Facebook may be denying any wrongdoing, but a California judge is disagreeing with the social networks' disagreement to the tune of a $9.5 million dollar settlement today.

The Los Angeles Times reports that the settlement comes in response to a class-action lawsuit over Facebook's Beacon program that published what users were buying.

The decision allocates $6 million of the settlement to a "digital trust fund" that will go to organizations that study online privacy, says the Times article. The Times explains the bit of controversy hovering around this final decision:

Over the objections of privacy advocates, Facebook will have a seat on the fund's three-member board. It consists of Chris Jay Hoofnagle, who heads the Berkeley Center for Law & Technology; Tim Sparapani, Facebook's public policy director; and writer Larry Magid.

While some people are saying that the settlement is unfair in a few ways, Justin Brookman, a senior resident fellow at the Center for Democracy and Technology, seemed to disagree. The general contention has been that Facebook will have one seat on the three-member board for the "digital trust fund" and that it was already required to pay money out to promote online privacy, as our own Sarah Perez discussed when the settlement was first announced last October.

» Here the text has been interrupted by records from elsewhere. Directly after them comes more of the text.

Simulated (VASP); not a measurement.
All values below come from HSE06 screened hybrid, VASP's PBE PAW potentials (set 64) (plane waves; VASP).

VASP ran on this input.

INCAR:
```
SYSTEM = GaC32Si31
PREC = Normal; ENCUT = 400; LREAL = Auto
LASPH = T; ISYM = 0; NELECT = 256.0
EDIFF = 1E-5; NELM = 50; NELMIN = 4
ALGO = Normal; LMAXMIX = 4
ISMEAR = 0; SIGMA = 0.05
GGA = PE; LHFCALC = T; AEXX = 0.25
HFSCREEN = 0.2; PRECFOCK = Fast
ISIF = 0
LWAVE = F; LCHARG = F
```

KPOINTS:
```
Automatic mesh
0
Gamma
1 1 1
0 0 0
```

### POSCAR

Brookman said that today's decision is "a really good settlement for consumers", explaining that "there are really very few settlements that come up with that type of monetary figure."

He also contended that, while Facebook will have a seat on the board, it will be a minority member, as a majority vote requires two out of the three parties to agree. He said that the other two members, Hoofnagle and Magid, were both good choices who will act in the public's interest.

"We have a lot of confidence they'll make wise awards of the money," he said. "They both criticized Facebook when Beacon came out."

According to the Times, however, this may not be the end of the appeal process.

One privacy advocate said he was exploring whether he could appeal the decision. "This sweetheart deal for Facebook is outrageous and another indication they don't really want to ensure privacy online," said Jeffrey Chester, executive director of the Center for Digital Democracy.

Brookman noted, however, that a settlement like this for privacy issues was relatively unprecedented.